Empowerment-what does it really mean?
Jul 05, 2004 Comments (0)
Consulting the dictionary it states that the verb empower is to give someone official authority or the freedom to do something. The adjective empowering is defined as something that is empowering makes you more confident and makes you feel that you are in control of your life.
However in the work context the word empowered can mean different things to different people. Take for example a manager who from their perspective may want the staff to be
More proactive in their approach, take a greater level of responsibility, be more independent and look for solutions rather than problems, or contribute more. From the viewpoint of an employee empowerment can mean being allowed to take decisions on their own initiative, be allowed to get on with their job without interference or greater levels of autonomy.
On the face of it these viewpoints appear compatible but it is what happens in practice that counts. As with many things the devil is in the detail. Often organisations just say the words. In reality you are only empowered as long as you make decisions that are covered in the 200 page policy manual, or before you make a decision you must consult your manager. Empowerment can be scary for managers what happens if they go off on some wild tangent that is outside the plan, or maybe they will start doing things differently. It can also be scary for employees. Suppose they make an incorrect decision and management comes down like a ton of bricks.

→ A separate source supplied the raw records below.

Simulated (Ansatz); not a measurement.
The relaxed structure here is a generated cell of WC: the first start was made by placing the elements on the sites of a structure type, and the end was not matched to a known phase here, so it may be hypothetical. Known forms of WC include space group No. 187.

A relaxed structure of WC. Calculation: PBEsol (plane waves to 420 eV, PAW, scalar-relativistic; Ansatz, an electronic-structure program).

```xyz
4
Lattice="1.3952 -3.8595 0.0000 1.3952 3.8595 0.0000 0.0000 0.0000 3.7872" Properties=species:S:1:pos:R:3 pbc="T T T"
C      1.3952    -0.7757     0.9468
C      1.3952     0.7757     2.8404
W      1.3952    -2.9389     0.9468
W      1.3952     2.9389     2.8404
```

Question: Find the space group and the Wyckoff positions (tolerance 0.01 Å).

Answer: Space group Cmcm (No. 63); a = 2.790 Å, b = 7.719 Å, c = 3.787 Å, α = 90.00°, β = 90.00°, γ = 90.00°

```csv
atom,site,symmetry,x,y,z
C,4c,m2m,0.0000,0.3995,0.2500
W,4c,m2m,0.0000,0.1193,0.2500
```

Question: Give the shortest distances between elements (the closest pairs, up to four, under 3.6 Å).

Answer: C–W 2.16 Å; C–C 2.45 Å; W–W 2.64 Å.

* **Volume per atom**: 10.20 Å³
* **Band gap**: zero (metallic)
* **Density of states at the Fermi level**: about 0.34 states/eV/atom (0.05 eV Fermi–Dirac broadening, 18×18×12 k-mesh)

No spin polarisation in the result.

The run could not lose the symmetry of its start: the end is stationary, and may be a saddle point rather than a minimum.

Empowerment can help companies be far more effective but it does mean establishing clear guidelines for accountability, responsibility and authority. Managers need to spell out exactly the role and responsibility of each employee and what latitude they have in making decisions. It also means that managers have open up and share information so that employees have the correct knowledge and information on which to base decisions.
It is easy to write in strategic plans that you are or wish to empower your people. It is quite another to empower people in reality so that they can make decisions without constant management oversight. Establish clear guidelines for what you really mean by empowerment and let your people get on with what they were recruited to do.
Empowerment is not just about words it takes action to achieve.